We spoke about the situation in Maghreb, including around the Western Sahara settlement. Russia sees no alternative except continuing the search for ultimate compromises under the UN auspices exclusively through negotiations in order to ensure a lasting resolution of the Western Sahara problem.

Our friends informed us about the latest developments in various crises on the African continent. Russia is ready to support the efforts of the African Union member states and various sub-regional groups on the African continent to resolve all these conflicts with the assistance of the UN and with respect for the interests of the corresponding states and peoples. We will continue to support the “African solutions to African problems” principle. The international community should encourage these efforts by the Africans in every possible way.

We are unanimous in our position that an irreconcilable fight against international terrorism is needed. We, the same as Mauritania, oppose double standards in this area and stand for a truly partner-like joining of efforts, because otherwise, if anyone attempts to use extremists for any geopolitical goals, nothing good will come out of it, as practical activities in various regions repeatedly convinced us.    

I believe that our talks were quite productive and that they will definitely contribute to the further development of our relations.

Question: Is it true that the Syrian National Dialogue Congress in Sochi will be postponed? Is this subject on the agenda of the possible talks between President of Russia Vladimir Putin and US President Donald Trump, and your meeting with US Secretary of State Rex Tillerson?

Sergey Lavrov: Preparations for the congress are underway. It has not been postponed, because the date for it was not made public. The media mentioned a certain timeframe, but the official date has not yet been announced.

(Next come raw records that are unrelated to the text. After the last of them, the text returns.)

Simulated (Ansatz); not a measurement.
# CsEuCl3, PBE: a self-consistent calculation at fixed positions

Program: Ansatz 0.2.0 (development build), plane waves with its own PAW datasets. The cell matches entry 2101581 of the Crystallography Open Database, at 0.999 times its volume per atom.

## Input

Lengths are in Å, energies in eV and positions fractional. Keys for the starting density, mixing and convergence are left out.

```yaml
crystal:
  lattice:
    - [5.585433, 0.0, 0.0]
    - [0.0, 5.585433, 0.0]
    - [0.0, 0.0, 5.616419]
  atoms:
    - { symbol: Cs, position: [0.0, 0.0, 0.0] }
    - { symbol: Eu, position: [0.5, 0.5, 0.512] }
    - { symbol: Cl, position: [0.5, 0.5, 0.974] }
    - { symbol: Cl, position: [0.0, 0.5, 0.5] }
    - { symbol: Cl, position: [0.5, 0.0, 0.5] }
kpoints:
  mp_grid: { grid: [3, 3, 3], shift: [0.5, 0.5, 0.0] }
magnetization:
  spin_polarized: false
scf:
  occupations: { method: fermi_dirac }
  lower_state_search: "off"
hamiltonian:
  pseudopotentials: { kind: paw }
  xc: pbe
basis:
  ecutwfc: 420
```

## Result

We are coordinating the agenda, the timeframe, as well as organisational and other aspects of the congress with our partners in the Astana process, primarily Turkey and Iran, the other two guarantors of the Astana process. At the same time, we are maintaining contacts with the Syrian Government and the opposition in and outside Syria. I can tell you that we have received a positive response, although some forces have categorically refused to talk with the Government, demanding a change of government and posing as the only true representatives of the Syrian people. These are typical sentiments for the Syrian opposition groups living abroad. They have been treated kindly, for obvious reasons, by those who needed them to kindle the anti-Assad campaign, and now they presume too much. However, they should think about the people, not themselves. The only way to settle this crisis is to bring together representatives of all Syrian ethnic and religious groups, as well as all ethnic and political forces at the negotiating table, as per UN Security Council Resolution 2254, which urges the opposition as well as the Syrian Government to work towards agreements based on universal consensus. This is the task that has been set before the congress.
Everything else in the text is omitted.